> Also in the case where you have a
> http://www.some.where/dir/page.html
> URL you could try asking for the truncated
> http://www.some.where/dir
> page and see where the server redirects you to. Again it can only be
> corroborative evidence...
I just tried our main server (Apache 1.0.5 [1]) with the following URL:
http://www.armigeron.com/people/spc
And got a redirect back for
http://www.armigeron.com/people/spc/
I then tried:
http://attache.armigeron.com/people/spc
And got a redirect back for
http://www.armigeron.com/people/spc/
Not too bad. Won't really help for stuff like:
http://www.armigeron.com/people/spc/
http://www.armigeron.com/people/spc/index.html
But at least it might lead me to the actual correct host to use.
> Add to your list the IP address as well - I've had engines index part of
> my site under IP address as someone used the IP to link to it instead of
> the FQDN.
I'd probably do a reverse name lookup on the IP address, then go from
there. If the name doesn't resolve, then discard the URL.
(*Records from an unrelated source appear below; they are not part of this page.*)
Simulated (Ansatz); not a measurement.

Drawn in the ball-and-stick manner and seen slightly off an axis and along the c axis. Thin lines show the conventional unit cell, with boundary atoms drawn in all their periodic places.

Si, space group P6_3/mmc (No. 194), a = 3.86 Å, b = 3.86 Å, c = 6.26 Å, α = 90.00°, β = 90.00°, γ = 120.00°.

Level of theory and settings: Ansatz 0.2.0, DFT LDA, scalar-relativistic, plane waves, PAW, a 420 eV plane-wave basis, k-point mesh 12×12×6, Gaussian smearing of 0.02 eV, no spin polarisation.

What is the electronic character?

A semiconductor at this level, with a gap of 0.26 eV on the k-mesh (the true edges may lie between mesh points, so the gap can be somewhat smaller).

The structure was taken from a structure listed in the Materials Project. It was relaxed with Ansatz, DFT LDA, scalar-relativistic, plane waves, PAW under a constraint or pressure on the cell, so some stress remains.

> Watch out for AOL who seems to have case independent names in the 'file'
> part.
>
Now this I didn't know (now why did they go and do a stupid thing like
that?). I was planning on keeping individual server records (for things
like robots.txt, last time visited, etc) so I guess it shouldn't be too hard
to figure out if a web server has case insensitive filenames or not.
Another idea I had (and it was just an idea) was to have my robot send a
message to the web master at a site (if an address can be found - postmaster
as a last resort) giving the location of the robots.txt specification if a
robots.txt file was not found (404), plus a small file they can use:
-----------
# for more info, check out http://www...
User-agent: *
Disallow:
-----------
But ONCE (or maybe, once every six months or so). If robots.txt is found,
then no message is ever sent.
-spc (At least then, more web masters would hear of the concept ... )
_________________________________________________
This messages was sent by the robots mailing list. To unsubscribe, send mail
to robots-request@webcrawler.com with the word "unsubscribe" in the body.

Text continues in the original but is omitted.